MAHA SHIVARAATRI PALAHAARAM 
Garlic, onion, or dishes prepared with masala, and rice are avoided during all 'vrathams'. During Shivaraatri a simple and saatvic palahaaram (food which does not agitate or distract  the tranquility of  mind) is prepared to break the day long fast after offering it to the Lord. 

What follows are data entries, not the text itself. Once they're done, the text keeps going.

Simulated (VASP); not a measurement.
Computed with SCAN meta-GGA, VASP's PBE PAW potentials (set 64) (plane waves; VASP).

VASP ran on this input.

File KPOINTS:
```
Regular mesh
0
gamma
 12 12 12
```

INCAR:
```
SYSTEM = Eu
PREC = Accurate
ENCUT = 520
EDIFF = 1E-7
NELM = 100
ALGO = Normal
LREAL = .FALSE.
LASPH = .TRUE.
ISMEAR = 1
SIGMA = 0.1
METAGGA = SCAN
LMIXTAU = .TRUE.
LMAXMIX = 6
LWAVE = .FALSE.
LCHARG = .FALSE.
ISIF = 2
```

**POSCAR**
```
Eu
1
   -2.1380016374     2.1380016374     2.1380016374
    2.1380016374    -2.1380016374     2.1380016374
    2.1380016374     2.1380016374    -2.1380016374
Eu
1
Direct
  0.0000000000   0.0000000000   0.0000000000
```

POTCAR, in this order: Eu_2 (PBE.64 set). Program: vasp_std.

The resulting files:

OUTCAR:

Here are a few recipes for the occasion.
 URULAIKIZHANGU HALWA / POTATO HALWA
 INGREDIENTS 
Potatoes - 1 cup (Cooked and  Grated ) 
Sugar - 1 cup 
Ghee - 2 tbsps + 1 tsp 
Cardamom powder - 1 pinch 
Saffron strands - a few 
Raisins - a few 
Cashew nuts - a few 
METHOD 
1. Pressure cook and peel the potatoes. 
2. Grate the cooked and peeled potatoes. 
3. Heat one table spoon of ghee and fry the grated potatoes till you get a pleasant aroma.
4. Add  sugar and keep stirring until the sugar dissolves. 
5. Add  saffron strands and cook till the halwa thickens. 
6. Add ghee and keep stirring till the halwa becomes shiny and leaves the sides of the pan and switch off flame. 
7. Mix in cardamom powder. 
8. Fry the cashew nuts and raisins in one teaspoon of ghee and garnish the Urulaikizhangu Halwa. 
RAJMA  SUNDAL / RED KIDNEY BEAN SALAD 
INGREDIENTS 
Kidney beans /Rajma - 500 gms 
Salt - 1 tsp 
Lime - 1 big 
Sesame oil - 1tbsp 
Mustard seeds - 1/2 tsp 
Black gram dal - 1/2 tsp 
Asafoetida - 1 pinch 
Chopped green chillies - 1 tsp 
Chopped fresh ginger - 1 tsp 
Curry leaves - a few 
Broken red chillies - 2 
Chopped coriander - 1 tbsp 
Chopped Cucumber - 4 tbsps 
Fresh grated coconut - 4 tbsps 
METHOD 
 1. Soak Rajma over night. 
2. Pressure cook adding one cup of water until three whistles. 
3. Drain the cooked Rajma and keep it aside. 
4. Heat oil in a pan and add mustard seeds. 
5. When the mustard seeds  crackle add the black gram dal and fry till golden in colour. 
6. Add the broken red chillies,chopped green chillies, chopped ginger and curry leaves  followed by asafoetida. 
7. Stir in  the cooked Rajma and salt. 
8. Stir and cook till dry and then squeeze the juice of lime. 
9. Switch off flame. 
10. Garnish with fresh coconut gratings, chopped coriander leaves and chopped cucumber. 
 JEVVARISI PONGAL / SAGO PONGAL
INGREDIENTS 
 Sago - 2 cups 
 Whole green gram - 1 cup 
 Salt - 3/4 tsp 
 Sesame oil - 2 tbsps 
Coarsely crushed pepper - 1 tsp 
 Cumin seeds - 1 tsp 
 Chopped green chillies - 1/2 tsp
 Chopped  fresh ginger - 1/2 tsp 
 Curry leaves - a few 
Fresh coconut gratings - 2  tbsps 
 Cashew nuts - a few 
Ghee - 2 tbsps 
METHOD 
1. Soak whole green gram over night. 
2. Cover with water and cook for 15 minutes adding a pinch of salt,and drain. 
3. Wash Sago thoroughly, cover with water and allow it to soak for three hours till it becomes soft. 
4. Drain the sago and keep aside. 
5. Heat oil and add the crushed pepper and cumin seeds. 
6. Add chopped green chillies , ginger and curry leaves. 
7. Add the thoroughly drained sago and cook till it becomes slightly transparent. 
8. Mix in the cooked whole green gram and salt. 
9. Keep stirring now and then until all the moisture evaporates, and then switch off flame.  All the grains will separate as the pongal cools down. 
10. Heat ghee and fry the cashew nuts and add it to the pongal. 
11. Garnish with fresh coconut gratings. 
 Offer the Urulaikizhangu Halwa, Rajma Sundal and Jevvarisi Pongal to Lord Shiva, and then enjoy the Palahaaram.